MHB Evaluating Summation: Find $\sum_{i=1}^{\infty} (-1)^{i+1}f(i)$

[Saitama]

Problem:
Consider a function $f(n)$ defined as:
$$f(n)=\sum_{r=1}^n (-1)^{r+1} \binom{n}{r} \left(\sum_{k=1}^r \frac{1}{k}\right)$$
Find the value of
$$\sum_{i=1}^{\infty} (-1)^{i+1}f(i)$$

Attempt:
I write $\sum_{k=1}^r (1/k)=H_r$.

The sum I have to evaluate is
$$f(1)-f(2)+f(3)-f(4)+\cdots$$

I tried writing down a few terms and tried to see the difference of consecutive terms...
$$f(1)=H_1$$
$$f(2)=2H_1-H_2$$
$$f(3)=3H_1-3H_2+H_3$$
$$f(4)=4H_1-6H_2+4H_3+H_4$$
...but I don't see if this helps.

Although I have posted this in the Pre-Algebra and Algebra forum, please feel free to use any Calculus approaches as I am not sure if the problem involves the use of Calculus.

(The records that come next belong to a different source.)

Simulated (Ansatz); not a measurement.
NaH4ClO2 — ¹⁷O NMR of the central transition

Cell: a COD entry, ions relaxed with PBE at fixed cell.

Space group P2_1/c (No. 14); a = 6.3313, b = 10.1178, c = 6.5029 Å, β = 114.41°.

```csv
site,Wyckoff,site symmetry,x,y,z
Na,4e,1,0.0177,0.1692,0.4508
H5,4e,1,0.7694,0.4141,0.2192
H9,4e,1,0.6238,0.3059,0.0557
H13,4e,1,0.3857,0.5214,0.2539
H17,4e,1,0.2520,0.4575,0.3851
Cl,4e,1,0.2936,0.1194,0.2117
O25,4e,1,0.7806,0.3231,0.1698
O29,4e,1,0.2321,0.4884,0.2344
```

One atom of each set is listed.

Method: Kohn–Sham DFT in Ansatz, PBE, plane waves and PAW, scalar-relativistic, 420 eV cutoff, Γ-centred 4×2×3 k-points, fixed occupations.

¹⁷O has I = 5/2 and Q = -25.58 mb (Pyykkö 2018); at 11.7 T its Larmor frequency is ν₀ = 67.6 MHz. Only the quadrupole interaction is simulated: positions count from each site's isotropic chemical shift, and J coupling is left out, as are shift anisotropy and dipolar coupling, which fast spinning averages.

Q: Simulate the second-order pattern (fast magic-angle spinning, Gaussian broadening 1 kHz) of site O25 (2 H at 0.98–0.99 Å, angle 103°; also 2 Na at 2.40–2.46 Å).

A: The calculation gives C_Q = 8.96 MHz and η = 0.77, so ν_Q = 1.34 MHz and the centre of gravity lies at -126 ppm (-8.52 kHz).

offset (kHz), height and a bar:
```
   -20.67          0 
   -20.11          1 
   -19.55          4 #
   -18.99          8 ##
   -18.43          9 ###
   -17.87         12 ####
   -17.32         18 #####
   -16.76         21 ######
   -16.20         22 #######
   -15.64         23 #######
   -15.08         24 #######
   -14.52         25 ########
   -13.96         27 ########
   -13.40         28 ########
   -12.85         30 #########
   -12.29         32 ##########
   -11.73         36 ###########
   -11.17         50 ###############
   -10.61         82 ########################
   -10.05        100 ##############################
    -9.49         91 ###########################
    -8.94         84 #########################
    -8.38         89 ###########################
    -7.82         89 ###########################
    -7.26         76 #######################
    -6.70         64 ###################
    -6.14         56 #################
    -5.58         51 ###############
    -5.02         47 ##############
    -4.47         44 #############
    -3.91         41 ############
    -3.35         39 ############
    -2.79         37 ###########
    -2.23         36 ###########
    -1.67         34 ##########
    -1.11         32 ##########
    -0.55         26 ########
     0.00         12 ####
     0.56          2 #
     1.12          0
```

Any help is appreciated. Thanks!

 

[chisigma]

Problem:
Consider a function $f(n)$ defined as:
$$f(n)=\sum_{r=1}^n (-1)^{r+1} \binom{n}{r} \left(\sum_{k=1}^r \frac{1}{k}\right)$$
Find the value of
$$\sum_{i=1}^{\infty} (-1)^{i+1}f(i)$$

Attempt:
I write $\sum_{k=1}^r (1/k)=H_r$.

The sum I have to evaluate is
$$f(1)-f(2)+f(3)-f(4)+\cdots$$

I tried writing down a few terms and tried to see the difference of consecutive terms...
$$f(1)=H_1$$
$$f(2)=2H_1-H_2$$
$$f(3)=3H_1-3H_2+H_3$$
$$f(4)=4H_1-6H_2+4H_3+H_4$$
...but I don't see if this helps.

Although I have posted this in the Pre-Algebra and Algebra forum, please feel free to use any Calculus approaches as I am not sure if the problem involves the use of Calculus.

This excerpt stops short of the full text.